There is a quaint little shop in a neighboring community that has been designed just for fun. Within there awaits a variety of unfinished clay pieces that have been shaped into dinnerware, figurines and various novelties. Customers can browse the art studio for something appealing, select it and set about choosing from the multitude of paint colors and stencils to create a one-of-a-kind masterpiece. As a beginner in this experience, I came to try my hand at painting pottery, but ended up taking home more than a clay form.
Since the studio was filled with almost endless options, I decided to start simply and paint a little square serving platter. I found a few stencils of ferns that would fit any occasion and carefully selected various shades of green and a neutral background color that contained tiny flecks of contrasting color. Imagining how lovely it would be when it was all done, I took my time and gave careful attention to the details. Yet, despite my careful effort, the results seemed, well … lifeless. The richness and depth I had envisioned just wasn’t there.
Realizing I had done the best I could, I took the pitiful little plate to the owner who instructed me to write my name and date on the back of my work. The kiln would permanently infuse my signature into the plate, making it easy for the owner to identify whose work it was. “It will be fired and ready for pick up next week” she said enthusiastically. I thanked her but quietly wondered if I would ever actually use it. Though the experience had been lots of fun, it was apparent that my best effort produced less than great work.
The week past and the scheduled pick-up day arrived. I stepped to the counter and gave my name to the owner, who slipped into the holding room and returned with a plate I was sure belonged to someone else. It had been completely transformed. The formerly dull clay now displayed a rich depth and beauty. In the heat of the kiln, the glaze covering had been sealed and accomplished what I could not. It perfected the work.
The experience brought to mind Malachi 3:2-3 “But who can endure the day of His coming? And who can stand when He appears? For He is like a refiner’s fire and like launderer’s soap. He will sit as a refiner and purifier of silver; He will purify the sons of Levi and purge them as gold and silver, that they may offer to the Lord an offering in righteousness.”
How is it possible for sinful man to stand righteously before the Lord? The truth is, it’s not. Our lives are lot like my plate. We invest a lot of time meticulously trying to make them something of value, purpose and beauty. We may even have noble intentions of using our time for the good of others, but unless it is given to the Refiner, the One who formed the clay in the first place, and willingly accept transformation through the finished work of Jesus, we are incomplete, lacking depth in our souls and righteousness in our works.
In the end, what really matters is how the Lord will see us when He returns. If we have lived entirely by our own designs and refused the covering of Christ, we will be unfit for His Kingdom and unable to enter. God’s desire is that none would be found in such a condition. But he gives us the freedom to choose.

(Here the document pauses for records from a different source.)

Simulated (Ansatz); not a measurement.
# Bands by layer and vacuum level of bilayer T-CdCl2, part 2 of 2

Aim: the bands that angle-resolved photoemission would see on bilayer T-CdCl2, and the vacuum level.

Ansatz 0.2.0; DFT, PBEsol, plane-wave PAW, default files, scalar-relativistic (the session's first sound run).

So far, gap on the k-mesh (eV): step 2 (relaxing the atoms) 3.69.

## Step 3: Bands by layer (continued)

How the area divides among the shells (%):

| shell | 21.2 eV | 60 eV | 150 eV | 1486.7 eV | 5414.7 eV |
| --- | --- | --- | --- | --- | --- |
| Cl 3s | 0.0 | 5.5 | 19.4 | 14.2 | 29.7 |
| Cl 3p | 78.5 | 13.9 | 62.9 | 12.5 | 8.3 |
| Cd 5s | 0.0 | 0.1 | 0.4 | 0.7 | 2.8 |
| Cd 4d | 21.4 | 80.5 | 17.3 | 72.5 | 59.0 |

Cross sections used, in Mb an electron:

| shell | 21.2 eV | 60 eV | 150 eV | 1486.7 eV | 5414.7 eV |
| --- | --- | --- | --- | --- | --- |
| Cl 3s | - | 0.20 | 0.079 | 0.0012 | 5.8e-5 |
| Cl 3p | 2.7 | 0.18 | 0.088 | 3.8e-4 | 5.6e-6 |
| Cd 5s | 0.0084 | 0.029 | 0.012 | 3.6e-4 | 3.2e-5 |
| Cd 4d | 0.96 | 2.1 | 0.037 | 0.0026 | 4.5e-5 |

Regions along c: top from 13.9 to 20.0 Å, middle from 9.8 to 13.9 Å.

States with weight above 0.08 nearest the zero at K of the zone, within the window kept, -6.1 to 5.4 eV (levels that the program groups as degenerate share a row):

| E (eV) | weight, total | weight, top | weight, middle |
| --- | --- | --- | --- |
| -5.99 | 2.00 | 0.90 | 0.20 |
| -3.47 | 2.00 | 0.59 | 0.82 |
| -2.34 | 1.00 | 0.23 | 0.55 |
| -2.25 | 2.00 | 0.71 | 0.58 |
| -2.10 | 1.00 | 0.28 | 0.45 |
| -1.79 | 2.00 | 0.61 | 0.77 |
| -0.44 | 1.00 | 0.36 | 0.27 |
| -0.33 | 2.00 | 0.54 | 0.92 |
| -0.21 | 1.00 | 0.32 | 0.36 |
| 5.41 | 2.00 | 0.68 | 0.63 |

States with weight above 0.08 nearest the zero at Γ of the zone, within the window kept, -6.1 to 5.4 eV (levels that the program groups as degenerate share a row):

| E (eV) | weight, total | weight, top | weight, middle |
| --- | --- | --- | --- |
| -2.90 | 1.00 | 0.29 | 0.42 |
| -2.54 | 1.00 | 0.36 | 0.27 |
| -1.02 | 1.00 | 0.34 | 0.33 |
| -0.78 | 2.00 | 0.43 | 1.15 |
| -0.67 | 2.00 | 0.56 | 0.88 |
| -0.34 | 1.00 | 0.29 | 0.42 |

Maybe you’ve been striving to refine yourself for a long time and you’re weary of trying to make something beautiful of your life. Stop. Understand that you are limited. Come as you are to Jesus, for He loves you beyond anything you can imagine. He proved that at Calvary and sealed it when He stepped out of the Garden Tomb. His finished work offered a covering of righteousness that transforms believers before a Holy God.
Are you willing to turn to Him? If you are, He will take the dull clay of your life and make it the masterpiece He intended from the beginning. What was lifeless will be a shining testimony of His grace. And you will be a glorious new creation.